Deutsche Bank - "Each week - beginning with an announcement this Friday - Euro-area banks will have the option to re-pay part of the more than 1 trillion in 3-year LTRO liquidity drawn a year ago from the ECB. Many observers play down the FX impact of these prepayments as insignificant. In contrast, we think it is a major milestone.
First, the ECB will now stand out as the first central bank in the world where exit from unconventional policy is beginning. For all the focus on the timing of Fed exit, the ECB balance sheet is about to shrink in a manner equivalent to the Fed selling Treasuries. Eurosystem excess liquidity has already dropped by close to 200bn EUR on the back of lower MRO take-ups. But the opening of the prepayment window will accelerate this process. Indeed, even assuming a 5bn weekly run rate on the prepayments - equivalent to an unwind of only half of the vLTROs - would result in an end-14 excess cash position close to that prevailing before the 2008 crisis.
Second, and as a consequence of the above, a shrinking ECB balance sheet has the potential to lead to "stealth" rate hikes even before the Fed ends QE. Because the EONIA money market demand curve is convex, an initial 100-200bn prepayment (as the market expects) will have a modest impact on the short-end of the curve. Our fixed income team note that excess cash needs to drop below 300bn for a bigger effect. LTRO prepayments run on a weekly basis, however, and the market is forward looking in its behaviour. Irrespective of the initial amounts announced this Friday, "liquidity wind-down" risk will be a latent force creating greater two-way moves in Eurozone yields and will contrast strongly with the Fed's commitment to keep policy rates fixed through 2015.

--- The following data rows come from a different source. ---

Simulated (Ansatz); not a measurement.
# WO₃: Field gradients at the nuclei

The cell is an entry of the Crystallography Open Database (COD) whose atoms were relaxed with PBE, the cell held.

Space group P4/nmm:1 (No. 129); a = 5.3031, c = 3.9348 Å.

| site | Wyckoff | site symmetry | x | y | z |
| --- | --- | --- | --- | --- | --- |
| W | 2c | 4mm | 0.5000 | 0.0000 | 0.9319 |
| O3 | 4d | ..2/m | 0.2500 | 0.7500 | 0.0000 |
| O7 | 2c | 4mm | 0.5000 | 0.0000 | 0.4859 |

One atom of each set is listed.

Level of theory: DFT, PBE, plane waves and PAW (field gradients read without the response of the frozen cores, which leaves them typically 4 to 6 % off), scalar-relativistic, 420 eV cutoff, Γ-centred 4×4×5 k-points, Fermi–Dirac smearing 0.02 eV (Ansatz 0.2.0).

What is the implication of all of this for EUR/USD? Ultimately, and as the 2008 and 2010 experiences showed, premature tightening may force the ECB to backtrack and may even make the Eurozone crisis worse later in the year. For now, however, we view tighter policy as highly supportive of the EUR. At a time when Fed balance sheet expansion is running at full throttle and all ZIRP currencies are competing for funding status, the "Great Exit" is beginning on the European side of the Atlantic. Combined with our view of upside risks to Euroarea data on the back of a positive credit impulse in coming months, we view the LTRO prepayments as a significant positive for the euro. We continue to target a break above 1.35 in EUR/USD and remain bullish vs GBP,CHF and JPY as well."